As a responsible international stakeholder, China should help ward off a global slowdown, or even a recession, the World Bank group president has said.
China will continue to be a growth engine in the global economy but it faces the challenges of an international slowdown because of the subprime mortgage crises in both the United States and Europe, Robert B. Zoellick said.
"China and the world economy are related," Zoellick told China Daily. "Coming back to the 'stakeholder' concept, we need to adjust our approach to the new challenges."
In September, the World Bank Beijing office said that the recent international financial market turmoil may affect China's economy, but that the country is well placed to absorb the impact.
"The World Bank is in a good position to work with China" to fight against global economic woes," he said.
Zoellick came up with his "stakeholder concept" in September 2005 when he was the US Deputy Secretary of State, saying in a speech: "As a responsible stakeholder, China would be more than just a member; it will work with us to sustain the international system that has enabled its success.
"The logic behind the concept is that China, after 30 years of fast development, has interest in the system and so it has reason to be engaged, and meanwhile, it has responsibility in the international system."
Zoellick said over the weekend that "China's economy is healthy", adding that the demand it creates will partly help sustain the global economy.
The World Bank has said China's domestic economic climate remains buoyant, with high profit and credit growth, investment strong and consumption robust.
It forecast 11.3 percent growth for China this year and slightly below 11 percent the next. It said a strong macroeconomic position provides room to adjust the domestic policy stance, if necessary, to maintain high growth.
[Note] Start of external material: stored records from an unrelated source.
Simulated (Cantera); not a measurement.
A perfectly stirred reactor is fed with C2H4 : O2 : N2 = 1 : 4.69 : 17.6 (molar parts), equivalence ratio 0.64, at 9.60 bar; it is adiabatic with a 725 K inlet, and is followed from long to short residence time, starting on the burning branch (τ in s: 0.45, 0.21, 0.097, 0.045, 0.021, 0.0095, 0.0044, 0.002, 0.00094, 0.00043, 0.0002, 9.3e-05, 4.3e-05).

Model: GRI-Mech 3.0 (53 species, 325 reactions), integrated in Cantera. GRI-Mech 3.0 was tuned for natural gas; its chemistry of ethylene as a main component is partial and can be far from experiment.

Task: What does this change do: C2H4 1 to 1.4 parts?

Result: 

Gross domestic product grew by 11.5 percent in the first three quarters of this year from the same period last year.
However, Zoellick predicted that the US economy would certainly slow down and a recession may emerge.
He spent Friday and Saturday in Guangdong and Sichuan provinces and Chongqing Municipality to identify the country's development challenges before meeting Premier Wen Jiabao in Beijing yesterday. He is scheduled to meet State leaders and Cabinet ministers this week.